Sunday, July 19, 2015

Recipes of the Week–July 20, 2015

Golden Beet and Beet-Greens Salad with Yogurt, Mint and Dill

From: http://cooking.nytimes.com/recipes/12545-golden-beet-and-beet-greens-salad-with-yogurt-mint-and-dill


  • 2 pounds medium golden beets in skin, well washed (or red or other beets)
  • 12 to 16 ounces beet greens (or chard or other greens)
  • 1 teaspoon coriander seeds
  • 1 teaspoon cumin seeds

For the vinaigrette

  • cup red onion or shallot, finely diced
  • 2 garlic cloves, finely grated
  • 3 tablespoons red wine vinegar
  • Salt and pepper
  • 1 teaspoon toasted cumin-coriander mixture
  • Pinch cayenne
  • 4 tablespoons extra virgin olive oil

For the yogurt sauce

  • 1 cup full-fat plain yogurt
  • 1 garlic clove, finely grated
  • Salt and pepper to taste
  • Pinch cayenne
  • 1 teaspoon toasted cumin-coriander mixture
  • 2 tablespoons fresh mint, finely chopped
  • 1 tablespoon extra virgin olive oil
  • 3 tablespoons freshly snipped dill for garnish


Roast the beets: Put them in a baking dish in one layer (if some beets are larger, halve them so they will cook evenly). Add about 2 inches water to the pan and cover tightly with foil. Bake at 375 degrees for at least an hour, or up to one and a half hours, until fork tender. Remove the foil, pour off the liquid and let cool for a few minutes, then peel while still slightly warm. Cut into wedges and set aside.

Cut beet greens into 1-inch ribbons, then wash well 3 times in abundant cold water to remove any sand or grit. Bring a large pot salted water to boil. Add the greens and cook briefly till wilted, about 2 minutes. Drain, cool under running water, then squeeze out excess water.

In a dry pan over medium heat, toast the coriander and cumin seeds until fragrant and just lightly browned, about 2 minutes. Grind to a coarse powder in a mortar or spice mill.

Make the vinaigrette: Put the onion, garlic and vinegar in a small bowl and leave for 5 minutes or so, then whisk in the remaining ingredients.

Make the yogurt sauce: Put the yogurt in small bowl. Add the garlic, salt and pepper, cayenne, cumin-coriander mixture, mint and olive oil.

Season the beet wedges lightly with salt and dress with half the vinaigrette. In a separate bowl, lightly salt the greens and dress with remaining vinaigrette. Arrange dressed beets and greens on a platter and top with a little smear of the yogurt sauce. Sprinkle with dill, and pass the rest of the yogurt sauce at the table.
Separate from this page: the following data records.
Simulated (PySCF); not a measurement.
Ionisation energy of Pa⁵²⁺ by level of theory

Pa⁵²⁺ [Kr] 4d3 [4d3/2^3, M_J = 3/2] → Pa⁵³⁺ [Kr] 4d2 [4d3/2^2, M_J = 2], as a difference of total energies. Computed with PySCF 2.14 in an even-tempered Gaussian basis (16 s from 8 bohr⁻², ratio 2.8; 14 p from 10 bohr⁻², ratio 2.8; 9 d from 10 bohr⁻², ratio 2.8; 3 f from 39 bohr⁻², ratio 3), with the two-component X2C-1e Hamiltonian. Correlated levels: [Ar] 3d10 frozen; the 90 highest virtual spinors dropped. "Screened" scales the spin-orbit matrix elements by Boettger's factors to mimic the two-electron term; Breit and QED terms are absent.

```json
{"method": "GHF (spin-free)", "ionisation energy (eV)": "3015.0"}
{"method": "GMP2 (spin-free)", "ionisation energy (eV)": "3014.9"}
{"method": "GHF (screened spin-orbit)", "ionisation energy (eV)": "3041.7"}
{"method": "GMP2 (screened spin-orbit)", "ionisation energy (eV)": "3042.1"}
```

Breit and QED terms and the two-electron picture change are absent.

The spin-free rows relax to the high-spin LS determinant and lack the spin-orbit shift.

Spicy Skillet Turnip Greens  from: http://addapinch.com/cooking/spicy-skillet-turnip-greens-recipe/


  • 1 tablespoon olive oil
  • 1 medium onion, cut into wedges
  • 1 pound turnip greens, cleaned and chopped
  • ¼ cup water
  • pinch brown sugar
  • ⅛ teaspoon red pepper flakes (adjust to preference)




  1. Drizzle olive oil into skillet over medium heat.
  2. Add onion and cook until just tender, about 3 minutes. Then add ½ of turnip greens. Allow to cook down and add the remainder of the greens.
  3. Add water, brown sugar and red pepper flakes. Adjust the amount of red pepper to your personal taste.

 

Tokyo Bekana, - great to eat as you can use both the leaf and the stem. It is Japanese in origin, similar to a small Chinese cabbage. The stalks add a nice crunch to any salad. You can use them cooked or raw. Make a wrap. For a stir-fry add turnip greens, beet greens or chard. It is great in soups as well. You can substitute Tokyo Bekana in any recipes that calls for Pak Choi.

Pickled Tokyo Bekana from: http://growingjapanese.blogpost.com


1 small bunch Tokyo Bekana cabbage
1 small red chili (sliced with seeds removed)
100 ml rice vinegar
100 ml water
60 ml sugar
Black pepper (coarsely ground)

Steam the cabbage for about 5 minutes. Strain and, when cool, squeeze as much moisture out as possible and cut into bite size pieces.

Heat water, rice vinegar and sugar together. When sugar is dissolved, add the chili, then let the syrup cool. Add the cabbage, sprinkle with a pinch of coarsely ground black pepper and chill for at least 4 hours. Serve as a side dish with grilled or fired Japanese dishes.